The Ladies Professional Golf Association (LPGA) and the Ladies European Tour (LET) have announced they will embark on a joint venture aimed at growing the women’s game.
The LPGA and LET may be rival tours on either side of the Atlantic Ocean vying to attract the best female golfers in the world, but the European Tour are the poorer of the relations fighting to attract big names and stage weekly events.
The women’s game as a whole continues to lag behind the PGA Tour and European Tour quite significantly in terms of prize funds, although the LPGA stands up significantly more impressively than its cousin the LET does.
But officials involved in both of the governing bodies—the LPGA and LET—will work together to improve the female tour product, particularly in Europe and the rest of the world by harnessing the global attraction the LPGA almost boasts.

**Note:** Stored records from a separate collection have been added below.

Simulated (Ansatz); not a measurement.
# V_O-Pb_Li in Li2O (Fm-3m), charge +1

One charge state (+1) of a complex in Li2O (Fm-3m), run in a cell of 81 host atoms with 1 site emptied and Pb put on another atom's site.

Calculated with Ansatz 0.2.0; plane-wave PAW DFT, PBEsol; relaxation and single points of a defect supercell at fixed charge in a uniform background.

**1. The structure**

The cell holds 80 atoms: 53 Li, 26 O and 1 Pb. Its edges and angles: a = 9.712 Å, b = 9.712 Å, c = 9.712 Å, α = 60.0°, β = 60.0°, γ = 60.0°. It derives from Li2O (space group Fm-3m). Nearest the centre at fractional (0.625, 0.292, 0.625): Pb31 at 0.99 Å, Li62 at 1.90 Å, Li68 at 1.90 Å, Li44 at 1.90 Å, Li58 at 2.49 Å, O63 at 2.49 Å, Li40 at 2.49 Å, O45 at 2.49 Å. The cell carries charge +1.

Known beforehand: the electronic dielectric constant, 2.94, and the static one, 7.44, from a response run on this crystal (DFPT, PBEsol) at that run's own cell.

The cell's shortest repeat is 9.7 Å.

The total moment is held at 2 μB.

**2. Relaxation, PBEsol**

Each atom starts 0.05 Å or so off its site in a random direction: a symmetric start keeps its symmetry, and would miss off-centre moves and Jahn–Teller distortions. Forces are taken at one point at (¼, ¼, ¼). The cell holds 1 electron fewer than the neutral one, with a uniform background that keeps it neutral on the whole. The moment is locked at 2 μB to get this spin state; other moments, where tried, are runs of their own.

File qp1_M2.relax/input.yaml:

In a joint announcement made, the LPGA and LET said they have formed “a long-term partnership to significantly grow awareness, sponsor support, and professional playing opportunities for women in Europe” with the work already have started over the last two months prior to the arrangement being formally revealed.
LET Board Chair Marta Figueras-Dotti added: “Two teams, joining for one common purpose, will create opportunities we simply could not have pursued on our own.
“At its foundation, this joint venture is about creating opportunities for our members to pursue their passion, and their careers as professional athletes.
“In just the 60 days since we began working on this joint venture, we have already seen a dramatic impact on our LET Tour schedule—an impact that will be a positive result for virtually all of our LET Members.”
A lack of sponsorship and prize money has left some of the LET events in doubt for 2020 onwards, but the impact of working together with the LPGA—a decision which was officially voted through at the LET Annual Membership Meeting in Spain this week—is reaping some early benefits.
It is hoped the partnership will help “push women’s professional golf to new heights in Europe and around the world” as “their shared vision for the future of women’s professional golf and growth of the game, provides the core ingredients to ignite a tour loaded with upside potential.”
To achieve that, the LET calendar will be expanded from the 20 events staged in 2019 and a pathway will be created to the LPGA for the players enjoying most success.
LPGA Commissioner Michael Whan said: “This is an exciting next step for the LPGA’s mission to provide more opportunities for women in this game.
“Over the past 10 years, the LPGA has had tremendous success partnering with other golf stakeholders, including the USGA, PGA Tour, European Tour, R&A and PGA of America, to enhance opportunities for women worldwide.
“We are thrilled to deepen our relationship with the Ladies European Tour in an effort to create the strongest possible women’s tour in Europe.
“We have experienced incredible growth in women’s golf in the U.S., and this is an extraordinary opportunity to accelerate and expand the game in Europe as well. I’m excited that this is something we will build together, with the LET.”